The Goddess Of Spring was actually an embarrassment for the guys, but it was the first real test of human animation for the studio. (Animals were always used before because it’s just easier. Humans are VERY difficult.) In preparation for Snow White they brought in someone who had done it before (I can’t remember his name) and sort of succeeded. It’s not all that great, but it wasn’t too bad. And it’s interesting to see their first experiments.

Musicland is a really cool one that uses jazz and classical music to show different musical instruments in a fight over a couple of Romeo & Juliet type characters. A lot of fun.

And then there’s The Three Little Pigs. The song, “Who’s Afraid Of The Big Bad Wolf” was never meant to be a hit, but it became a rallying cry during the Depression. The short ran for nearly 10 years. One place in New York actually drew beards on the pigs on the poster. They got longer as time went on.

This was the first time that the characters were actually different from each other. Each pig had a separate personality and you can kind of tell what they were thinking.

This is a version that hasn’t been seen in a while, too. It had a joke that was deemed offensive during the big push for political correctness. The wolf shows up in a Jewish costume trying to get the pigs to buy a brush or something. Now it’s back and all is, well, weird in the world.

This cartoon was so popular that it was actually remade during WWII as The Thrifty Pig. The smart one built his house of Canadian War Bonds and the wolf was a Nazi. Other than that the two are almost identical. Both are pretty damn funny.

Overall these are pretty cool. Not as good or funny as Warner’s later cartoons, but they were probably more groundbreaking and just as important. Disney revolutionized the art of animation and kept topping himself.

Watch for a DVD of the Silly Symphonies coming from Mr. Maltin sometime next year.

THE FAT GIRL

A couple of years ago I saw Catherine Breillat film Romance. Ok, so I saw it because I heard that it had a lot of explicit sex in it. So sue me. But I did see the Blockbuster version, so everything was cut out, dammit. But, you know, even with the sex (and there was still quite a bit of it) I was thoroughly bored. It just wasn’t a very good movie. And most said it wasn’t one of her best, so I’m not just stupid.

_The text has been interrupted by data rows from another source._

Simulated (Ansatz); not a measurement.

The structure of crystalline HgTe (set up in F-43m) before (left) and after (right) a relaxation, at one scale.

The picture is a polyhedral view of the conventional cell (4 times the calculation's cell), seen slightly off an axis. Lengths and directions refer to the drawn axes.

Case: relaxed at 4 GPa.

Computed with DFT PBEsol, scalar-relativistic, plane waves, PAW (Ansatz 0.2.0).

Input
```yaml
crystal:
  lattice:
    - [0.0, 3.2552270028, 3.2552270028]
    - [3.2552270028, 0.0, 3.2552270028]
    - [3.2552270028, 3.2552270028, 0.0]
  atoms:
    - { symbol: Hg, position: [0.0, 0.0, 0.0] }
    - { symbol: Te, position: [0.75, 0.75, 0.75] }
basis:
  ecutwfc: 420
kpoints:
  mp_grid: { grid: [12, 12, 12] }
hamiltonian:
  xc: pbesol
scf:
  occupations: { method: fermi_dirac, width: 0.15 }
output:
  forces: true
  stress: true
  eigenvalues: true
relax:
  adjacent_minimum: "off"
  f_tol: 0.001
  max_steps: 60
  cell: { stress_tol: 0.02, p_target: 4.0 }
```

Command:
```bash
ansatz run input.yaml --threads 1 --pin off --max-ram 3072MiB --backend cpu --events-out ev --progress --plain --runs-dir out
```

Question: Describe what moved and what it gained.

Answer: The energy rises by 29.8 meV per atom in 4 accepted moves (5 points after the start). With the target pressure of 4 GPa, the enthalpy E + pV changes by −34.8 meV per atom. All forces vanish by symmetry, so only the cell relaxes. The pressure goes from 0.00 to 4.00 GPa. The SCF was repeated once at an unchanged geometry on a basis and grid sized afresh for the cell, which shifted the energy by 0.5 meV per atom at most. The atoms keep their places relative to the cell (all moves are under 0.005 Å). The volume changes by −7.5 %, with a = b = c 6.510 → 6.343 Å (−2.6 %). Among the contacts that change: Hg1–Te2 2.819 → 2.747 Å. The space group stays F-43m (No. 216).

But I figured I would give her another try with her new one. And I’m sort of glad I did. For the most part.

This was actually a retrospective/tribute to Breillat, so it started out with a bunch of clips from her earlier films. That made me want to check out some of the older ones and even give Romance another try.

Her new one, The Fat Girl, is about a couple of teenage sisters who are very close even though they fight quite a bit. Go figure. One of them, Elena, is a very pretty, sexually active virgin who wants to lose it to just the right guy. The other, Anais, is the girl of the title. She’s not very attractive and she knows it. She’s never been with a guy at all and she has no illusions about what her first time will be like. She wants it to be someone she can just fuck and forget. Just any guy will do.

Their parents are pretty much absent. Oh, they’re there, but they may as well not be. They don’t really seem to care about their daughters too much. The family is on vacation and the girls are pretty much on their own.

Elena and Anais meet Fernando (who looks like Ewen McGregor) and Elena is instantly in love. The two of them go through some pretty explicit scenes with Anais watching in another bed right next to them. That’s gotta be disturbing.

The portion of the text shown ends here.